UK Parliament / Open data

Energy Spending Priorities: Investors and Consumers

I welcome the fact that we are debating these important Energy and Climate Change Committee reports, but as my hon.

Friend the Member for Glasgow North (Patrick Grady) has ably demonstrated, it is a pity that we are doing so tonight when we should be discussing how we spend all the money that the Government spend—it is a whopping figure. There is a tinge of irony in the fact that less than three weeks ago, this country apparently voted to take back control to make this Parliament sovereign once again, and yet we cannot even properly debate how we spend our money.

Of the three reports, the investor confidence report is the critical one. It explodes the myth of the so-called long-term economic plan. The point about rhetoric versus reality is very much borne out. To quote the report, in reference to contracts for difference:

“merely stating that there may be three auctions this Parliament does not constitute a ‘plan’”;

In fairness, the absence of a plan around Brexit makes that look like a detailed, well worked out masterplan, but in reality it is not. All joking aside, the report goes on to say:

“We heard that policy uncertainty was weakening the case for investment in energy in the UK. This could mean that projects become more expensive to deliver—as investors demand a greater return on their investment to compensate for increased risk—or that projects simply do not go ahead. Moreover, any hiatus in energy investment could undermine the UK’s ability to meet climate, energy security and affordability objectives.”

In essence, all three sides of the energy trilemma have been undermined by the Government’s incoherent and ad hoc policy decisions. Throw in a dose of Brexit uncertainty, and there is a real requirement for the Government to provide some certainty if we are to meet the challenges of not just affordability of electricity and reducing carbon, but security of supply. All three of those are questionable. They were questionable before the Brexit vote, and the resulting increase in uncertainty has magnified that substantially. It is clear from the report that that has significantly undermined investor confidence, particularly in Scotland.
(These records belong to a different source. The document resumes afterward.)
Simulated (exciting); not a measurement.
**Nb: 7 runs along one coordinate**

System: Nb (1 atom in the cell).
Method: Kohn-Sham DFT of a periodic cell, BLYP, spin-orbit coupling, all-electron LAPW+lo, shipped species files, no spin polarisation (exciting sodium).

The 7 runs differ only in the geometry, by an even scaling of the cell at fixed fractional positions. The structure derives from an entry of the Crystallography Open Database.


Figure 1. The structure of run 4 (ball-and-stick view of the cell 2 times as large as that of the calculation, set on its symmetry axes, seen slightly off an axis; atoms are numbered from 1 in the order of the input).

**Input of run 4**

The undermining of our renewables industry in Scotland has been damaging. The discussions about carbon capture and storage are hugely undermining the Scottish industry. We had the potential in Peterhead to have both the world’s first floating wind farm commercially deployed, and carbon capture and storage in Peterhead power station. That would have given a relatively small part of Scotland a chance to be right at the global cutting edge of the carbon reduction and climate change technological advances. Unfortunately, one part of that is not going ahead, and that is substantially regrettable.

We have heard discussions about the regrettable fixation on one side of the levy control framework and the fact that there is an opaqueness around the levy control framework. I add to the Select Committee’s call for us to be shown the detailed working behind that. We need an understanding from the Government that if investment in low-carbon technology drives down price, thereby increasing the notional overspend on the levy control framework, it does not necessarily lead to greater cost for the consumer. If we are undermining investment in the low-carbon industries based on a desire to protect the consumer—that would be a reasonable position to start from, although not necessarily one that I agree with wholeheartedly—we need to look at what we are

doing in the round. The report says that the increase in the cost of the levy control framework from the fall in the wholesale price of conventional electricity will be half a billion pounds, but that is not an additional cost to the consumer. It is certainly not a reason to cut the support—the long-term investment in the future—that investment in renewable energy will bring.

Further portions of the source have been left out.